In the next two years, the U.S. may get a lot less solar and wind power than it could.
It’s not a shortage of solar panels or the cost of turbines. Rather, it’s a problem of the perverse nature of federal incentives for renewable energy. Right now, the owner of a solar or wind energy project can get a federal tax credit based on the value of the project or the electricity it produces. But many owners don’t have enough tax liability to make use of the entire credit, and their search for a “tax equity” partner has created a logjam in the renewable energy market.

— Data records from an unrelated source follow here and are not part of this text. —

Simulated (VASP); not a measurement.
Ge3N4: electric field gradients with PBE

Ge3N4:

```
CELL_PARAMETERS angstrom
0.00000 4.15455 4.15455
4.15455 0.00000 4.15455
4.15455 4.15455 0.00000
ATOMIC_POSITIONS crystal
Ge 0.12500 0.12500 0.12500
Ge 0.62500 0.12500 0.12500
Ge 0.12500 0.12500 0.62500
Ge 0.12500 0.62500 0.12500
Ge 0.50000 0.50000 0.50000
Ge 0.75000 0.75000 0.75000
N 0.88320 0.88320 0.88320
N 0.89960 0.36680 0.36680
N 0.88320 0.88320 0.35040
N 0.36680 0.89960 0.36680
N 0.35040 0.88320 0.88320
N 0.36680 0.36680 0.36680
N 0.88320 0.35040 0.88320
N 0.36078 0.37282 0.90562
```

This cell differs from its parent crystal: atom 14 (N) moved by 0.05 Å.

CITI calculates there is a need in solar for $10 billion to $12 billion in tax equity for 2012 through 2014, but not more than $5 billion in tax equity is available. That, Salant said, is “a massive supply-demand imbalance” that is not “going away anytime soon.” [emphasis mine]
The following graphic (from the article) illustrates:
A big part of this big money problem is a focus on big projects (and technologies that can’t economically be done at small scale):
“PV can be done on a much smaller scale and be economic, and a large project can be done in phases. It’s a lot easier to finance $250 million or $500 million than it is to get $3 billion all at once.” [Concentrating solar power] requires vital economies of scale “so you’ve got to raise $2 billion all at once. That’s a lot harder to do than to raise $500 million four times.”
That’s a small-scale solution to a big problem. There may be a handful more folks who can invest $500 million than $2 billion.
But there are millions more Americans who could invest a few thousand dollars in community-based solar and wind power. In 2009, American taxpayers cumulatively paid $865 billion in federal income taxes. If just 1 in 100 could invest in a renewable energy project, it would nearly quadruple the tax equity market (from $3.2 billion to ~$12 billion). And since 1 in 3 Americans will be able to get electricity from rooftop solar for less than their utility provides in the next decade, policy makers should find a way to open the small investor floodgates
The answer is community-based solar and wind projects, for three reasons:
- Economies of scale (without excessive size)
- Smaller investment increments (financed with bank loans and paid back with energy savings)
- Much greater political support
But there are three policy solutions needed to enable community power:
- Community net metering – to allow project owners to share the project’s electricity output. Right now, most state policies require utilities to allow net metering, but only for a solar or wind project on your own property.
- Simplified securities law – to make community-based projects easier. Right now, there’s little difference between setting up a mutual fund and setting up a community solar project, and both take a lot of lawyers. (Learn more in this report)
- Smarter federal tax incentives – to allow community-based institutions to host community-based projects. Non-profits, cooperatives, cities and counties are logical entities to build projects, but they can’t (easily) use federal tax incentives for solar and wind power. This raises the stakes for problem #2.
Some of these policy solutions are already in play. As many as eight states already offer community net metering. The federal 1603 cash grant (now expired) was one of the best tools for community-based projects (like this one); President Obama has proposed another solution.
The U.S. could spend the next few years letting wind and solar power development lag because of artificial financing constraints. Or policy makers could use two or three carefully crafted tools to open the floodgates to a massively democratic investment in local, clean energy.